Saturday, May 31, 2014

Teach Ten Thousand Stars

I sat in the social worker’s office, doing some final grading. I was the official “regular ed teacher” who  obediently signed off on the papers that were handed to me as one by one, seniors sat through their exit meetings from our school’s “Exceptional Children” (read, in NCspeak, Special Ed). Three different counselors emptied their caseloads and each adjured me to take out some work, I didn’t have to pay attention to the proceedings. But I did.
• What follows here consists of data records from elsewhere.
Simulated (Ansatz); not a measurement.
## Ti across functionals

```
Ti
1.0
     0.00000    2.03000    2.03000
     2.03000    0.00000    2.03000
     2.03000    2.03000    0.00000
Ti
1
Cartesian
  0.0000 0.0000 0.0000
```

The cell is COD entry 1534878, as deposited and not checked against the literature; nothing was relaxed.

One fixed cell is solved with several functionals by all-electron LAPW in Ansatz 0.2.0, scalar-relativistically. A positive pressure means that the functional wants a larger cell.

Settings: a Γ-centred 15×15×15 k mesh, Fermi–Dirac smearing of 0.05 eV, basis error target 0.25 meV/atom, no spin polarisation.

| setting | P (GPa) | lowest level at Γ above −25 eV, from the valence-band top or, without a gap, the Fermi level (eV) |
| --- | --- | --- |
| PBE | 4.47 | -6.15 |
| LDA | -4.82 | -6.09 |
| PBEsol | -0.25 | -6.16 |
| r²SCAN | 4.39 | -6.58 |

Dull-looking children sat opposite me, staring at me instead of at their counselors. I was less threatening, I suppose. I gave them encouraging smiles and whispered “congratulations!” when the counselor read off in a dull voice that they were being exited out of the program and out of high school, nervous that I was interrupting the proceedings. As the counselors informed student after student that they were now 21 and being timed out of the benefits of the program, and indeed out of high school, or that they'd scraped through their diploma and could now move on to an uncertain future, I felt a mounting hysteria build. She asked each kid, “do you have plans for after?” None of them did. “Well, hopefully you’ll find a job.” Hopefully. I wanted to stop the proceedings, insist that these children not sign until more help was given them in figuring out the next step. But I signed, and signed, and wondered whether I am content to be a cog in an evil machine instead of the thinking, justice-seeking human being I wish to be.

The last counselor was different. For each child, she built them up. “This is your exit meeting… legal blather, legal blather… and guess what?” The children looked up, anticipating. “You are graduating high school with a diploma, and exiting the Exceptional Children’s Program! That means you don’t need our help anymore? How does that feel?” These children smiled, nodded, lit up. Several reached over to shake my hand of their own volition as they exited the office. They had summer jobs, or had applied for them with her help. Note to self: always spin positive.
 
I passed out goodbye notes to two of my classes. It’s a step up from last semester, when one class was all I could find it in my heart to write heartfelt goodbye notes to. I know these kids slightly better, too—have gotten better at finding out who they are and what makes them tick. They looked up, one by one, to say thank you as I passed among them. As my shining pupil in my last class walked out, he muttered, “I’ll miss this class.” So will I.


Did I teach them anything this year? As I wobbled back and forth, finding my teaching philosophy? As I learned world history and struggled to come to grips with the real, not the textbook facts, well enough to teach it? Can they write better now? Can they read better now? Do they want to? Do they know themselves a little more than they did at the start, have a slightly better sense of their ability to make themselves over, to bring joy to the world and kindness, too? With all the testing, state standards, TFA data dumps and school requirements, did I kill their joy for learning, or help them see around that to the keen edge of knowledge’s horizon? The state exams next week will not prove any of that, but I must have, a little. Still, the adage that teachers learn more than ever their students do, is forever true. And it’s okay. Because it will come back to the students.

I’d rather learn from one bird how to sing than teach ten thousand stars how not to dance.